Replica Preserve Commit Order and Measuring Lag

Nov 21, 2024 Dec 22, 2024

#mysql #replication #lag #preserve-commit-order

With multi-threaded replication (MTR), a replica can commit transactions in the same order as the source, or not. This is determined by sysvar replica_preserve_commit_order (RPCO). As of MySQL v8.0.27 (released October 2021) it’s ON by default, but it was OFF by default for several years prior. In either case, it’s relatively new compared to 20+ years of single-threaded replication for which commit order was not an issue or option. But with MTR, it’s important to understand the affects of RPCO, especially with respect to the focus of this three-part series: replication lag.

This is a three-part series on replication lag with MTR and the Performance Schema:

Part	Topic
1	Group commit and trx dependency tracking
2	Replica preserve commit order (RPCO)
3	Monitoring MTR lag with the Performance Schema

Links to each part are in the upper right ↗ (or top on small screens). This part presumes you’ve read part 1.

Diagram Conventions
For simplicity in the following diagrams, let's pretend each numbered trx (1–10) is also its timestamp from the source. So trx 1 committed at t=1 on the source. And furthermore, let's pretend trx 10 just committed, so now = 10. Units are seconds.

Single-threaded

Compared to MTR, single-threaded replication is trivial and replica commit order isn’t an issue because there’s only one order with one thread.¹

Let’s say we have 10 transactions (trx), from the replica point of view:

Diagram 1: Single-threaded replication

Diagram 1 shows:

Trx 1 (blue) has been applied (committed) by the replica into its binary logs
Trx 2 (red) is actively applying but not committed yet
Trxs 3–7 (grey) have been received (in replica relay logs not shown) but not applied yet
Trxs 8–10 (grey, dashed outline) have not been received yet but they exist in the source binary logs

There’s no question of order: trx are applied in the order they’re received, which means they’re applied in on the replica in the same order they were committed on the source. In this example, that order is 1 to 7, then 8 to 10 once those trx have been received.

Apply vs. Execute
Read Why MySQL Replication is Fast to learn why replicas apply transactions, not execute them.
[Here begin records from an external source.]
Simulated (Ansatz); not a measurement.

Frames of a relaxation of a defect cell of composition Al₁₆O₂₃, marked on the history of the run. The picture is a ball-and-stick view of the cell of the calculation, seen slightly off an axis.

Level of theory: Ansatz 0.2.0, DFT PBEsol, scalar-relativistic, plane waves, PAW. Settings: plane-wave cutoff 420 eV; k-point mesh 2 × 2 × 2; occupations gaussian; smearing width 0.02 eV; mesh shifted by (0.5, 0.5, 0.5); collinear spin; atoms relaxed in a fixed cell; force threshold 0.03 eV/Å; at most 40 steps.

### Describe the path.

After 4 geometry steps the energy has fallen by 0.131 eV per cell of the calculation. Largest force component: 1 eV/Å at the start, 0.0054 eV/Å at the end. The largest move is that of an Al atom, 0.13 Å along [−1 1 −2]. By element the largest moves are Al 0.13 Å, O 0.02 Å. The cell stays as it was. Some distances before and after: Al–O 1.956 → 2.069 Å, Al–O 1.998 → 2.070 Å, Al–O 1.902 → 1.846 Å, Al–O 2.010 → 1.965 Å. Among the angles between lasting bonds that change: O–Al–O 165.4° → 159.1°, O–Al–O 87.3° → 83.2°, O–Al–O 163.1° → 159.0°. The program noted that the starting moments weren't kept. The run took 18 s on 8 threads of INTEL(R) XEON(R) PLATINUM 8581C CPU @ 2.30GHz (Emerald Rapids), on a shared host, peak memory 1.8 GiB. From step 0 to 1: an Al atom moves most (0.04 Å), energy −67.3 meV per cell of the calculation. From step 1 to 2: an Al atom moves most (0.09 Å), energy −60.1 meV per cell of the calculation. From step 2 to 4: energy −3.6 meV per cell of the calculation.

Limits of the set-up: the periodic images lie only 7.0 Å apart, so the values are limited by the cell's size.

With single-threaded replication, lag equals now minus the timestamp of the trx being applied by the SQL thread.

In diagram 1, lag = 10s (now) - 2s (trx 2) = 8s. If nothing else changes, the replica should catch up to the source (apply trx 10) in 8 seconds.

Why not calculate lag as now minus trx 7? Because trx 2–7 can be lost. Trx 2 might fail to apply. Even if it doesn’t, the replica could crash right after trx 2 and purges its relay logs (trx 3–7) for crash-safe replication recovery.² Since relay logs can be large, reporting lag this way would be misleading because in terms of durably applied trx the replica is 8s behind, not 3s.

Last important point with respect to single-threaded replication: there cannot be any gaps, like trx 1 and 3 are applied but trx 2 is not. A single threaded replica never skips transaction.³ This makes reasoning about and measuring single-threaded replication lag easy, but MTR is a different story.

MTR and RPCO

As of MySQL v8.0.27 (released October 2021), replica_preserve_commit_order is ON by default, which is a good default.

Version	RPCO Default
≥ 8.0.27	ON (Enabled)
≤ 8.0.26	OFF

Not coincidentally, in chapter 7 of Efficient MySQL Performance, which was written around the time of 8.0.25, I advised setting RPCO on (contrary to the default at the time). A rare case of a technical book being ahead of its time.

Since RPCO was off for several years, there’s probably hundreds of thousands of MySQL instances running with it off. Let’s understand what it affects when it’s off or on.

The following diagrams use the same conventions as diagram 1, but they show two worker threads instead of one.

RPCO OFF

Diagram 2: Simplified view of multi-threaded replication with replica preserve commit OFF

Diagram 2 shows the old default: replica_preserve_commit_order = OFF for MySQL ≤ 8.0.26. Worker 1 is assigned trx 5, 6, 7. Worker 2 is assigned trx 1–4. Blue is committed and red is applying (not committed). Since RPCO is off, each worker applies and commits transactions in parallel. (The emphasis on “and commits” will be important later.)

Diagram 2 is not wrong but the visualization makes it look like MySQL will fill in the gap between trx 1 and 5, which is not what happens when RPCO is off. Diagram 3 is technically more accurate and more likely:

Diagram 3: Realistic view of multi-threaded replication with replica preserve commit OFF

Since trx apply in parallel and RPCO is off, trx can (and probably will) be committed by the replica in a different order than the source. As a result, the source and replica will have different transaction histories. (A transaction history is an ordered set of committed transactions.) This may or may not be a problem.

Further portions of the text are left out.